Graph as Point Set
- URL: http://arxiv.org/abs/2405.02795v2
- Date: Thu, 30 May 2024 18:44:49 GMT
- Title: Graph as Point Set
- Authors: Xiyuan Wang, Pan Li, Muhan Zhang,
- Abstract summary: This paper introduces a novel graph-to-set conversion method that transforms interconnected nodes into a set of independent points.
It enables using set encoders to learn from graphs, thereby significantly expanding the design space of Graph Neural Networks.
To demonstrate the effectiveness of our approach, we introduce Point Set Transformer (PST), a transformer architecture that accepts a point set converted from a graph as input.

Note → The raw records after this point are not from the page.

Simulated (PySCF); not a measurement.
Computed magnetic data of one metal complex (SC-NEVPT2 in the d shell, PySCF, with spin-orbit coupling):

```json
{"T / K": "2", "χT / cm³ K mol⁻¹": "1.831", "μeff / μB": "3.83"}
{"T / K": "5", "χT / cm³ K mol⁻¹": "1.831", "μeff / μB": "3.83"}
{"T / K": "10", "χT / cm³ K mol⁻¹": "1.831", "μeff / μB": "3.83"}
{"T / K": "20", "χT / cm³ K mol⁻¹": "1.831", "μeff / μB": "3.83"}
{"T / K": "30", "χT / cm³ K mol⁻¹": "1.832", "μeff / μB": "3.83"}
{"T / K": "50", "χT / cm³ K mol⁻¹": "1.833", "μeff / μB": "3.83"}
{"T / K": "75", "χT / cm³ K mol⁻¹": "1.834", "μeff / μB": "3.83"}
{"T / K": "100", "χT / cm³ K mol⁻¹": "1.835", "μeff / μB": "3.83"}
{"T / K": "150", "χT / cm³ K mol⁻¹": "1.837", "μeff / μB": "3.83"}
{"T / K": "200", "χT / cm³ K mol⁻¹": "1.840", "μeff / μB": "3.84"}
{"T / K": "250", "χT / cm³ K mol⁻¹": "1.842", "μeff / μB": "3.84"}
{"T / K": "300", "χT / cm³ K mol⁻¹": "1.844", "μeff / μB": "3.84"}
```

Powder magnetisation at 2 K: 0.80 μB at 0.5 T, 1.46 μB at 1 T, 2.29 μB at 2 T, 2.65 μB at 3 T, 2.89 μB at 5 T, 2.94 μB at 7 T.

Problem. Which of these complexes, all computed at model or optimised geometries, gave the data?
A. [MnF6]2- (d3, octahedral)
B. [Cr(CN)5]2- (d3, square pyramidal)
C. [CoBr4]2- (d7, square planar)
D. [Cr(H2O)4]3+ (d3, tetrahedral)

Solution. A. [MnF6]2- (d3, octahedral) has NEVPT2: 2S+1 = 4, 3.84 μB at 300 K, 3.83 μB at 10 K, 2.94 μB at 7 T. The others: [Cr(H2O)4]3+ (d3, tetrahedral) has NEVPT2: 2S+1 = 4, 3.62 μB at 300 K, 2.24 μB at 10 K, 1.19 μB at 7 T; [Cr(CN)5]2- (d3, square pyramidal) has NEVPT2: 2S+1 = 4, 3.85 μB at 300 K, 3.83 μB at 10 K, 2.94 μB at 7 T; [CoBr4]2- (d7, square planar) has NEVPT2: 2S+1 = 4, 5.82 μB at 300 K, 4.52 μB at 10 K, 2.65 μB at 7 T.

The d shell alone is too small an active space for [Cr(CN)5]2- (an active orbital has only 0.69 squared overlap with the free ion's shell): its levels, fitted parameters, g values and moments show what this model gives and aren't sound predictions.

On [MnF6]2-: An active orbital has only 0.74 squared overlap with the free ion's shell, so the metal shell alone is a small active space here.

- Score: 31.448841287258116
- License: http://creativecommons.org/licenses/by/4.0/
- Abstract: Graph is a fundamental data structure to model interconnections between entities. Set, on the contrary, stores independent elements. To learn graph representations, current Graph Neural Networks (GNNs) primarily use message passing to encode the interconnections. In contrast, this paper introduces a novel graph-to-set conversion method that bijectively transforms interconnected nodes into a set of independent points and then uses a set encoder to learn the graph representation. This conversion method holds dual significance. Firstly, it enables using set encoders to learn from graphs, thereby significantly expanding the design space of GNNs. Secondly, for Transformer, a specific set encoder, we provide a novel and principled approach to inject graph information losslessly, different from all the heuristic structural/positional encoding methods adopted in previous graph transformers. To demonstrate the effectiveness of our approach, we introduce Point Set Transformer (PST), a transformer architecture that accepts a point set converted from a graph as input. Theoretically, PST exhibits superior expressivity for both short-range substructure counting and long-range shortest path distance tasks compared to existing GNNs. Extensive experiments further validate PST's outstanding real-world performance. Besides Transformer, we also devise a Deepset-based set encoder, which achieves performance comparable to representative GNNs, affirming the versatility of our graph-to-set method.